Because of its low cost, Excel is also a nice prototyping tool: you can create a fully functional chart or dashboard and use it to get user feedback or evaluate other tools.
Minimum data visualization literacy…
It’s hard for you to respect a thing whose mere existence you don’t recognize or you are not aware of. We do need a minimum data visualization literacy (Elijah Meeks’ words in the podcast). We need to become aware of how certain design choices impact the effectiveness of our visual communication.
Elijah believes that this is dangerous: it focuses on “maximizing numeric precision” and, worst of all, it “becomes inoculation almost against any kind of challenging or more advanced chart types”. Also, “the people that hate pie charts the most are the people that have that level of data visualization literacy”. He cites Stephen Few’s books as examples of promotion of this level of literacy.
While I don’t disagree with Elijah on this, I tend to be more optimistic. I see a minimum data visualization literacy as a necessary first stage of a rite of passage where you have to get rid of a truckload of long-held misconceptions, fight peer pressure and, at the same time, try to keep internal and external clients.
I wrote this in my book:
However, I remain concerned that this [3D effects and pie charts] may be the only part of the message received outside of the data visualization community. I’m also concerned that, stripped of these two mainstays of antiquated visual representations, people now feel lost between a world that is no longer theirs and another that they’re just beginning to explore.

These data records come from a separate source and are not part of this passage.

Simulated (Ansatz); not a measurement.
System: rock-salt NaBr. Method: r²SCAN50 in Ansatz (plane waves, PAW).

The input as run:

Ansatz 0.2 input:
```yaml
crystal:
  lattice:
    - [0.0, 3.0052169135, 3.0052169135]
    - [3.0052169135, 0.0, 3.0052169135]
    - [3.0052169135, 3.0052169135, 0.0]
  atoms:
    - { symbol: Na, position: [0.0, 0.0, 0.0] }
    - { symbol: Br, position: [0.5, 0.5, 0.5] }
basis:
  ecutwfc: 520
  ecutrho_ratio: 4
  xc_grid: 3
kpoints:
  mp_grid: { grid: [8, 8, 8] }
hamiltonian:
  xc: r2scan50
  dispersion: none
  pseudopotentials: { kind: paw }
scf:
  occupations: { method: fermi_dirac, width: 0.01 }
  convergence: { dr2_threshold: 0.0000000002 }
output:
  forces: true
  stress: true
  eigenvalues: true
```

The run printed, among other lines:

Horror vacui and all, maybe people need to replace those misconceptions with a fresh set of dogmas. Temporarily, I hope.
… and beyond
Elijah is right when he says that there isn’t much structured training beyond the minimum data visualization literacy.
Things are a bit specific in the Excel world, where run-of-the-mill charts are the norm and where most people don’t change the defaults. We need good defaults and templates and a fast way of designing charts that adhere to the organization’s style guide (like this example). But we also need to understand the limited usefulness of these prepackaged messages, and tailor them to meet specific needs (or simply create something new from scratch).
Any training needs to take into account production processes and the expected skill set: many graphic designers need to improve their numeric literacy, while Excel users need to understand that design is not about making pretty things. Here are a few ideas (again, from my book) for this training, tailored for Excel users:
- Improve workbook structure and tidy your data;
- Better understanding of how statistics and visualization can work together in a symbiotic mutualistic relationship;
- There is no spoon. There are no chart types, only data points and visual objects and variables to help make sense of their relationships (network and geographic data have a different nature);
- Narratives, stories, landscapes: call them whatever you want to, but break the the mental barrier around the single chart;
- Less is more, but then add, change, emphasize or move things around;
- Approach color from a functional point of view;
- Aesthetics (as a starting point) have no place in Excel data visualization.
But, is training enough?
The best way to learn a language is to move to a country where it is spoken and be forced to use it 24/7. Everything else will slow you down. Think of data visualization as a language: you must use it and be surrounded by it. You can’t assume a one-day training course will change your life forever: it can only show you a path.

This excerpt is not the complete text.